The San Luis Obispo County Board of Supervisors voted 3-1 on Friday to set campaign contribution limits at $25,000, with Supervisor Bruce Gibson dissenting.
Hundreds of community members called in asking that the county go with an forthcoming state limit of $4,700. Opponents of the $25,000 ceiling voiced concerns that the higher limit would lead to corruption. Others argued that the county should not make a decision until a replacement for deceased Supervisor Adam Hill is seated.
Government watchdog Mike Brown said he is against limiting campaign donations while permitting unlimited independent expenditures — advertising spending from groups not working with candidate — because it will create an unfair playing field. Brown wanted to bar donations from people or businesses contracted with the county.
In the past, there were no limits on campaign contributions for county races. Then last year, Gov. Gavin Newsom signed legislation limiting campaign contributions to local candidates to $4,700 in cities and counties that do not have their own contribution limits. Those limits go into effect on Jan. 1, 2021.
Supervisor John Peschong wants local control. He noted that while Gov. Newsom signed the legislation limiting contributions for local races that do not set their own limits, the campaign contribution limit for his office is $31,000. Peschong also voiced concerns about independent expenditures overwhelming elections.
Gibson said 700 comments and letters supported lower contribution limits, while only one speaker was in favor of the $25,000 limit. Evidence, Gibson said, that supervisors Peschong, Arnold and Compton appear to be the only three people in the county in favor of the higher limit.
Rebutting Gibson, Compton noted that opponents of the $25,000 limit sent out a call for action, which requested recipients return a form letter objecting to the $25,000 limit or call in, and that the speakers were not reflective of the entire community.

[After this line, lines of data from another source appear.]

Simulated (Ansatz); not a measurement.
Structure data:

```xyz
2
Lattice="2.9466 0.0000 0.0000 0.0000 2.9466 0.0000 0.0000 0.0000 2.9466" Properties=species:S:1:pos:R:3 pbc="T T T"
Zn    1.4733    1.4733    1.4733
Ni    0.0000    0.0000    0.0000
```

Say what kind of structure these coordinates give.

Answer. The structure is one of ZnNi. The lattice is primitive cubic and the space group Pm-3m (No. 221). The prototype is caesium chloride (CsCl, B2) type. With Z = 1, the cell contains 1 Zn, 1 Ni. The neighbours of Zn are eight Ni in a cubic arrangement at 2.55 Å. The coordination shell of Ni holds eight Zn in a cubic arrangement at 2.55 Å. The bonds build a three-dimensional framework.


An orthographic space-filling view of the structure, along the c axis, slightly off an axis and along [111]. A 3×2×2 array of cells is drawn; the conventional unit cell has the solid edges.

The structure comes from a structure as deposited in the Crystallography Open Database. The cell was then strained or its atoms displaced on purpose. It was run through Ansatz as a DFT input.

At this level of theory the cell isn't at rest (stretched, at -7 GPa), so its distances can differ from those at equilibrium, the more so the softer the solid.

In response to concerns that the board should not take a vote with an empty supervisor seat, Compton said this was the last meeting in which the county can assert local concern.
Gibson also argued against having the SLO County District Attorney’s Office enforce the limits, while questioning District Attorney Dan Dow’s ethics. Peschong, Arnold and Compton said Gibson’s accusations were unfounded, and that Dow has displayed a high level of integrity while in office.